Obviously the author is a believer in German so-called “higher criticism” (Source, Form and Redaction criticism). This is so “yesterday” that most churches who believe this are dead or dying and certainly waning in influence. But apparently they are still around causing trouble for folks.
To be sure there are different types of literature in the Bible, allegory, apocalyptic and so on. Each in turn must be interpreted within the correct hermeneutical framework in order to get the right meaning. But this particular assessment violates the most basic principle of all interpretation. The more complex passages are interpreted in light of the simpler, and any deliverance you might concoct that runs contrary to the warp and woof of the balance of Scripture is obviously wrong and you need to go back to the beginning and try again.
Even if Jesus had intended to convey an additional (or even another) interpretation of what he said there, He didn’t rebuke them for having the items they counted in order to answer the master’s question. The disciples weren’t holding metaphors – they were holding fixed-blade swords. Jesus didn’t tell them to throw them away, even if our detractor is correct in his assessment of the passage (and I claim that he’s not). The disciples had swords before Jesus told them to find themselves a weapon, and they had they afterwards. The assessment fails at every turn.
Additionally, as I mentioned before, this assessment fails to consider the warp and woof of Scripture. I have never turned to this passage for demonstration of the right and even duty of self defense. As I’ve summarized before:
I am afraid there have been too many centuries of bad teaching endured by the church, but it makes sense to keep trying. As I’ve explained before, the simplest and most compelling case for self defense lies in the decalogue. Thou shall not murder means thou shall protect life.
God’s law requires [us] to be able to defend the children and helpless. “Relying on Matthew Henry, John Calvin and the Westminster standards, we’ve observed that all Biblical law forbids the contrary of what it enjoins, and enjoins the contrary of what it forbids.” I’ve tried to put this in the most visceral terms I can find.
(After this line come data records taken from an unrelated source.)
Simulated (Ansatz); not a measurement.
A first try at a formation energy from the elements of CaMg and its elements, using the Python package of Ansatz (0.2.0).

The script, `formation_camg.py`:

God has laid the expectations at the feet of heads of families that they protect, provide for and defend their families and protect and defend their countries. Little ones cannot do so, and rely solely on those who bore them. God no more loves the willing neglect of their safety than He loves child abuse. He no more appreciates the willingness to ignore the sanctity of our own lives than He approves of the abuse of our own bodies and souls. God hasn’t called us to save the society by sacrificing our children or ourselves to robbers, home invaders, rapists or murderers. Self defense – and defense of the little ones – goes well beyond a right. It is a duty based on the idea that man is made in God’s image. It is His expectation that we do the utmost to preserve and defend ourselves when in danger, for it is He who is sovereign and who gives life, and He doesn’t expect us to be dismissive or cavalier about its loss.
This same sort of thinking can be applied on a larger scale to states and nations as so expertly done by professor Darrell Cole in Good Wars (First Things), relying on the theology of both Calvin and Aquinas. But this is a bridge too far for some Christians who are just now dealing with the notion that they might be in danger.
Now a word of advice for the pastor who proffered this laughable interpretation. It’s things like this that cause congregants to lose respect for the pulpit, and nothing screams the irrelevance of the sermon more than the Biblical impossibility of the pronouncements of the pastor (or in other words, the inconsistency of what he says with the balance of Scripture). It’s just best to leave your own political aberrations out of the pulpit and teach the Bible.